Father Jim Martin graduated from Wharton and worked for General Electric, but eventually decided to take the cloth. | Courtesy of Jim Martin

Credit: Bonnie Mendelson , Bonnie Mendelson

Father Jim Martin: Wharton graduate, Jesuit priest...and film consultant?

Martin, a 1982 Wharton graduate and former Daily Pennsylvanian cartoonist, has led an eclectic career since leaving Penn: a job in corporate finance for six years at General Electric, a life change to become a priest in the Jesuit order in 1999 and now, a consultant on director Martin Scorsese’s passion project, the film “Silence,” starring Liam Neeson and Andrew Garfield. On Tuesday, Martin premiered the film in a special screening at the Vatican.

Scorsese, who for a long time has wrestled with his devout Catholic upbringing, based the film on the 1966 novel of the same name by Japanese author Shusaku Endo. It tells the story of two Jesuit missionaries in Japan during the country’s isolationist period when Catholics were persecuted and tortured for their faith.

The DP exchanged emails with Martin, who has been in Rome to premiere the film, to learn more about his experience working with Scorsese and his own spiritual growth since Penn.

DP: In general, how was working with and advising Martin Scorsese? Perhaps what was the capacity in which you consulted him? Was there a spiritual conversation or was it more consulting on technical aspects?

JM: It was a deeply moving experience. In essence, I helped in a few areas: First discussing with Mr. Scorsese and his co-screenwriter, Jay Cocks, the script in various stages. They were very open to my suggestions about how to make it more faithful to what a Jesuit would say and do in particular situations. And the conversations were both technical (how would someone celebrate Mass, for example), but also more spiritual (what a Jesuit’s response be to a period of spiritual silence might be.) Second, helping the actors, especially Andrew Garfield, whom I led through what we call the Spiritual Exercises, an intensive program of prayer and meditation, which took over six months.

DP: More personally, what defined your transition from man of the suit to man of the cloth? What sparked it and made the Jesuit order stand out?

JM: Well, I had gone to Wharton as an undergrad and then took a job at GE in New York. Wharton is, needless to say, an excellent school, and GE was a great place to work, but eventually I discovered that I was in the wrong place. One day I came upon a TV documentary about the Trappist monk Thomas Merton, and that prompted me to think about religious orders. Then a chance remark from a priest led me to the Jesuits. And what I liked most about them was the variety of their ministries: you have Jesuit scholars, pastors, physicians, social workers, and on and on. That appealed to my sense of adventure.

DP: The stereotypes of Wharton as a place that worships money abound — do you find them accurate?

JM: Remember, I graduated in 1982, so things may have changed. But I have to say, sadly, I did find some of that in the air when I was studying there. I received a superb business education, and was readied for a great career, but not once did anyone ask me the most important of questions: What are you made for? What would you most want to do with your life? Perhaps professors and advisers assumed that I knew that already, being at Wharton, but those essential “vocation” questions, which all young people need to hear, were not asked.

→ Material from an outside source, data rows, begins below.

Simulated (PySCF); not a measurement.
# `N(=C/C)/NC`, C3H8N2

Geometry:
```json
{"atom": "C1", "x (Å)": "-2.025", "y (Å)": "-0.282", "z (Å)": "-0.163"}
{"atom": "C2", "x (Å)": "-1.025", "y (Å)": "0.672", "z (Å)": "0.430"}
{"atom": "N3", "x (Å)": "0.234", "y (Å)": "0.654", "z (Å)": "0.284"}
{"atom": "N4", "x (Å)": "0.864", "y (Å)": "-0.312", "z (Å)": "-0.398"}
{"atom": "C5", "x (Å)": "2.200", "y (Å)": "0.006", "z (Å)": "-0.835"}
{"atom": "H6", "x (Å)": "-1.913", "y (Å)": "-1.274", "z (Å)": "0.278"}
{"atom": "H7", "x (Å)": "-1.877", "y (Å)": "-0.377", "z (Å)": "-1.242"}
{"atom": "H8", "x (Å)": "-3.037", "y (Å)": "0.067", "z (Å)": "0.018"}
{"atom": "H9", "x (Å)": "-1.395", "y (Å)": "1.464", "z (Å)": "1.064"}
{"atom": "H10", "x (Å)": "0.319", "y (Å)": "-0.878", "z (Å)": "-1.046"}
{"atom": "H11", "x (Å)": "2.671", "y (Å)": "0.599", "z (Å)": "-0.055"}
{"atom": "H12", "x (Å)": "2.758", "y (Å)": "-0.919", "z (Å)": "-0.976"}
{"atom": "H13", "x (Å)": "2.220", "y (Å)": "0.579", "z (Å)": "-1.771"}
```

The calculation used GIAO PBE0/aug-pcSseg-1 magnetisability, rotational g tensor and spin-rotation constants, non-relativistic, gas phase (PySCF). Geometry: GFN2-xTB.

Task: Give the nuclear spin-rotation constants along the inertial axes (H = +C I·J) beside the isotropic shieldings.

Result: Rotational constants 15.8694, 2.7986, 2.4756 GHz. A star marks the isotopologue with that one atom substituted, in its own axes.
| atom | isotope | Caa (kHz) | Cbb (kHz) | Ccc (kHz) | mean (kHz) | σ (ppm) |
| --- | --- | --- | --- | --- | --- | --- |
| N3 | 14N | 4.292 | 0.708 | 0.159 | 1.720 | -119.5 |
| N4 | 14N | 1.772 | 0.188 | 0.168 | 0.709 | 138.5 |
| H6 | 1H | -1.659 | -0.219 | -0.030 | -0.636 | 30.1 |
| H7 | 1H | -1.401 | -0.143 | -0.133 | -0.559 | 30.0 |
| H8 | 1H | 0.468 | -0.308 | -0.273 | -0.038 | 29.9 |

DP: Is there any overlap with Scorsese’s long relationship with the Catholic faith and your spiritual direction?

JM: Oh yes. Mr. Scorsese’s long relationship with the church has been, as he described it last night in a talk in Rome with us Jesuits, a “pilgrimage.” We all are traveling along a road when it comes to the church, and it can be smooth at times and bumpy in others. I feel much the same. It’s like any relationship, after all.

DP: How do you think your time at Penn and Wharton prepared you for meaningful and positive life? There is a social impact aspect of Wharton, but that is sort of pigeonholed. If things lacked, what advice do you have for Penn grads who seek to be better people?

JM: Penn changed my life. How could it not? It’s an amazing place. For one thing I am still close to my friends — many of whom I met in my freshman year at the Quad (Speakman [Hall], to be exact). Friendships like that always change your life. Second, my studies at Wharton really did help me to understand the world better. I often smile when I meet Jesuits who rail against corporate America or the business world, without really knowing much about the topic. So Wharton helped me to understand the way much of the world works.

As for advice to Penn students? I suppose it would depend on the Penn student. But in general I might say that Penn, while one of the greatest universities in the world, sometimes has a rather professional aspect to it. Maybe is colored by my experience at Wharton, and maybe this endemic in the 1980s but it sometimes felt that the mission of Penn was to help you get a good job. And that’s rather limiting. So my advice might be to try to prepare yourself not for a good job but a good life. What courses, situations, encounters, and so on, will help to, as we Jesuits say, “form” you into a good person?

DP: What about other alumni who find themselves in positions of high political power?

JM: Well, one of them is about to become president. But I’d say the same to all alumni in any position of high power, political or otherwise. Make decisions that are based not just on the bottom line, or on advancing your career, but on morality and the common good. Also, always ask yourself, “How will what I do affect the poor?” And if you are in a position of power make sure that you still encounter and accompany those who are poor and struggling.

This interview has been lightly edited for style and condensed.